Kyoto, Japan, 28th September, 2009
In association with the
Twelfth IEEE International Conference on Computer Vision
Object and scene categorization has long been a central goal of computer vision research. Changes in lighting, viewpoint, and pose, as well as intra-class differences, lead to enormous appearance variation, making the problem highly challenging. While advances in machine learning and image feature representations have led to great progress in 2D pattern recognition approaches, recent work suggests that large gains can be made by acknowledging that objects live in a physical, three-dimensional world.
By modeling objects and their relations in 3D, we can provide robustness to changes in viewpoint and pose and contextual constraints that reflects the underlying structure of real-world scenes. But to do so, we must answer several fundamental questions. How can we effectively learn 3D object representations from images or video? What level of supervision is required? How can we infer spatial knowledge of the scene and use it to aid in recognition?

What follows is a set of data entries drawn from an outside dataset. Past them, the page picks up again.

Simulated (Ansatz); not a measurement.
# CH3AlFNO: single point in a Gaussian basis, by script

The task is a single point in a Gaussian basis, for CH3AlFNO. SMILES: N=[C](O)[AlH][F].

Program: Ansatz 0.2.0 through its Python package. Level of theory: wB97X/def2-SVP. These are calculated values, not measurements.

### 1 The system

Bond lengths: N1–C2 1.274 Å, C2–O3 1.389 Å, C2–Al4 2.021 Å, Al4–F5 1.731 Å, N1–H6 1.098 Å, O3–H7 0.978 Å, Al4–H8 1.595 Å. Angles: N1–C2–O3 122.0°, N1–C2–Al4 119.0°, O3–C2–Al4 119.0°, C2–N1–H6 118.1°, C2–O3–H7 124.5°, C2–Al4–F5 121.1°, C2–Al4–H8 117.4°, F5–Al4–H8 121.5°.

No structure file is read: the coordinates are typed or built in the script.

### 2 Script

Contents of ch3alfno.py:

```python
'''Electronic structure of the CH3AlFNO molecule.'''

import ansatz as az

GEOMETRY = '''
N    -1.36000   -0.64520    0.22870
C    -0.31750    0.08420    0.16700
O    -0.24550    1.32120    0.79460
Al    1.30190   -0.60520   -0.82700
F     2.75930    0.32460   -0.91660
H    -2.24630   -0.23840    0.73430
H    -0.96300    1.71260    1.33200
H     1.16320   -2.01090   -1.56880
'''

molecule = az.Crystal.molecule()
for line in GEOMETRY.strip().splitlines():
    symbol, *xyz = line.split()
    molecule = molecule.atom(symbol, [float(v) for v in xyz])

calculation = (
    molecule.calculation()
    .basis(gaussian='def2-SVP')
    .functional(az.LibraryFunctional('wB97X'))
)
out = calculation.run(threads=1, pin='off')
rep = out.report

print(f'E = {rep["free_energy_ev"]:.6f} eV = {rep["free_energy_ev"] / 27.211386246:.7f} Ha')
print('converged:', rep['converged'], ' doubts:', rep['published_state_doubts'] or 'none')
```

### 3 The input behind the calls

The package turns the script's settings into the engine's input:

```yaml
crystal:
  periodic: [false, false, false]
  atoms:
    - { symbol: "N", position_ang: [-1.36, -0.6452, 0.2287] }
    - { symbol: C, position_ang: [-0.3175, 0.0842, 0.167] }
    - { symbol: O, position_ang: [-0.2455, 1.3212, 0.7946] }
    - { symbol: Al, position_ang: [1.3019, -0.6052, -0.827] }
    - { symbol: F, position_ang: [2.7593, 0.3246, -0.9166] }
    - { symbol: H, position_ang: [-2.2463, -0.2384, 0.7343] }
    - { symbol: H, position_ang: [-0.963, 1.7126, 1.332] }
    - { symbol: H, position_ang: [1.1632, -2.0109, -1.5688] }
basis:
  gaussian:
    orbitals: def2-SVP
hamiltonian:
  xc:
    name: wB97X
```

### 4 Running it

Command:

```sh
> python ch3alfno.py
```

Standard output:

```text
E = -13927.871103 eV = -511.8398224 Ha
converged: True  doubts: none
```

After the success of the 3dRR 07 workshop during the past ICCV 07, we are pleased to announce this second edition in conjunction with ICCV 2009. This workshop represents a great opportunity to bring together experts from multiple areas of computer vision and provide an arena for stimulating debate. We believe the complementary viewpoint offered by studies in human vision can provide additional insight on this fundamental problem. We encourage submissions that contain interesting new ideas, even with limited validation. Specific questions we aim to address include:
- What are suitable representations of the 3D geometry of object instances or classes which can be exploited for recognition?
- Can we expand known 2D spatial models (e.g. constellation models) to 3D?
Reconstruction and Recognition
- Can recognition and reconstruction be run simultaneously to enhance each other?
- How much does 3D information help?
- How detailed does the 3D representation need to be in order to achieve satisfactory recognition?
- How can we represent and infer the depth and orientation of surfaces and free space in indoor and outdoor scenes?
- How can alternative representations, such as depth maps and surface layout estimates, be combined to improve robustness?
Spatial constraints and contextual recognition
- How can we use/explore different degrees of 3D spatial constraints (e.g. ground plane) for recognition?
- How can 3D spatial constraints be used for joint recognition of scenes and the objects within?
- What can we learn from what we know about our own visual system? How do we humans represent 3D objects or the 3D environment? Can this inspire computational work?